Former Clark County School Board trustee Danielle Ford, who was one of the loudest critics of the district’s embattled Superintendent Jesus Jara, plans to launch a podcast by early June focused on education issues.
Ford mentioned her new project earlier this month while giving a public comment at a School Board work session, saying she’d uncover corruption in the school district.
Ford told the Las Vegas Review-Journal that she’ll likely name the podcast “Unraveling Education.” It will be available on major platforms such as iTunes and Spotify.
After departing the school board after four years, Ford said she felt like there was a lot the community — and people across the nation — should know about what’s happening in Clark County.

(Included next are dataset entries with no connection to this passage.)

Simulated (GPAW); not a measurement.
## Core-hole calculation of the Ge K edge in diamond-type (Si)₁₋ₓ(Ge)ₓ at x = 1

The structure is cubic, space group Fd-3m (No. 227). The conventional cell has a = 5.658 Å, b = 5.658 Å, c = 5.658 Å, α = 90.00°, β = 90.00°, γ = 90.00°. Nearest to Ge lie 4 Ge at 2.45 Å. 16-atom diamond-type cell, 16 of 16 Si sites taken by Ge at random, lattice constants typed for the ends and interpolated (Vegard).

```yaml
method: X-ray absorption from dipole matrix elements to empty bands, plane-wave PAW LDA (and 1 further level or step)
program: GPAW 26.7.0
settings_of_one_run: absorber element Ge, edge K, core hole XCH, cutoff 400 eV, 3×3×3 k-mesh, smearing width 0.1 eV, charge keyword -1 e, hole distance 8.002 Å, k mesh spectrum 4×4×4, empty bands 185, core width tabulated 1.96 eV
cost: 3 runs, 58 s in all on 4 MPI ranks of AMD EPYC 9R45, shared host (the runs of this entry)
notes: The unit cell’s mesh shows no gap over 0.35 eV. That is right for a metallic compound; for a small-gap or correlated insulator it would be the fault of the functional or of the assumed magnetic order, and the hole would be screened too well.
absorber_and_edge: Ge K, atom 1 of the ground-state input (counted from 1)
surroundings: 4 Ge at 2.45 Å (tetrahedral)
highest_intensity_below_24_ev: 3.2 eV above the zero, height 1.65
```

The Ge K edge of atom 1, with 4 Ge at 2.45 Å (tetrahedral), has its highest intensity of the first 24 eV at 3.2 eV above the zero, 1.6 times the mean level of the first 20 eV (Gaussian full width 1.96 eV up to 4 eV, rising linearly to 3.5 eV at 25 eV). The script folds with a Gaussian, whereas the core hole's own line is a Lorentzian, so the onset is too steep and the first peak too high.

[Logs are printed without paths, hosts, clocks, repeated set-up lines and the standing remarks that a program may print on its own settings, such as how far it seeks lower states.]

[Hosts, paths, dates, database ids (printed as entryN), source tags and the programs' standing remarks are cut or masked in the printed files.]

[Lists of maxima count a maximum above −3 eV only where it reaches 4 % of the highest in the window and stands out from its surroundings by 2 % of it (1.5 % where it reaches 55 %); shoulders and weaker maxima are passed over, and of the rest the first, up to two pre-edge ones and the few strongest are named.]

“I felt like I have a unique perspective,” she said.
The school district didn’t respond to a request for comment about Ford’s podcast.
During her tenure, Ford was among four trustees who voted to terminate Jara’s contract in October 2021, but a majority of trustees reversed course the following month.
During her public comment at the May 3 work session, Ford said it was obvious that Jara doesn’t want to be superintendent anymore and that the Clark County Education Association — led by “Jara’s buddy” John Vellardita — are involved.
The union recently released survey and poll results showing the majority of respondents have no confidence in Jara. Its representative council voted unanimously on a resolution calling for the superintendent to resign.
Ford alleged the “no confidence” survey results are being used as leverage for trustees Lola Brooks and Evelyn Garcia Morales — who are up for re-election next year — to be able to fire Jara and take credit for listening to the public.
If Jara is fired “for convenience,” the board would still have to pay out the remainder of his contract.
Brooks wrote in a Thursday statement to the Review-Journal that the comments alleged that she and Garcia Morales are conspiring with the teachers union to oust Jara.
“The events that transpired since that statement was made demonstrate how off base her speculations tend to be,” Brooks wrote. “Hopefully, Danielle recognizes she doesn’t have the same legal protections as a private citizen, when it comes to libel and slander, that she enjoyed as an elected official.”
At the end of the day, voters made their choice, Brooks wrote. “Danielle’s continued behavior demonstrates they made the correct one.”
Garcia Morales said in a statement that the community and district had a lot of work to do to continue prioritizing education.
“The Board of Trustees are laser focused on student outcomes and healing from a tumultuous past,” she wrote. “We have no room for distractions.”
‘Full blown corporate takeover’
Ford said her new podcast will delve into topics like how heavily local education is being influenced by national companies.
Ford — who said she’ll also share her experience as a trustee — noted the podcast will help empower the community to advocate for their children and others, and “essentially take back the school district.”
She said it will inform people and help them evaluate what might be happening in their districts in order to prevent “full blown corporate takeover.”
With billions of dollars involved annually, “education is big business,” she said. “There are bad actors in education, but it’s not the ones people think we should be worried about.”
Ford said she’ll cover topics such as school board governance, sex education, anti-racism initiatives and critical race theory. She’ll also talk about topics of interest to parents, she said, including recess, school start times and extracurricular activities.
Ford said that with each topic she covers, she’ll link it to history, talk about how it’s applied in Clark County and what other districts nationwide are doing.
Ford said the first series of about 10 episodes will be her speaking. From there, it will delve deeper into topics where she plans to bring in experts.
At least in the beginning, Ford said she’ll ask for support through donations and sponsorships.
Ford, whose background is in marketing, said she hopes to market the podcast nationally and speak to interested school boards in the future.
“I’m hoping that it expands to more than just a podcast,” she said.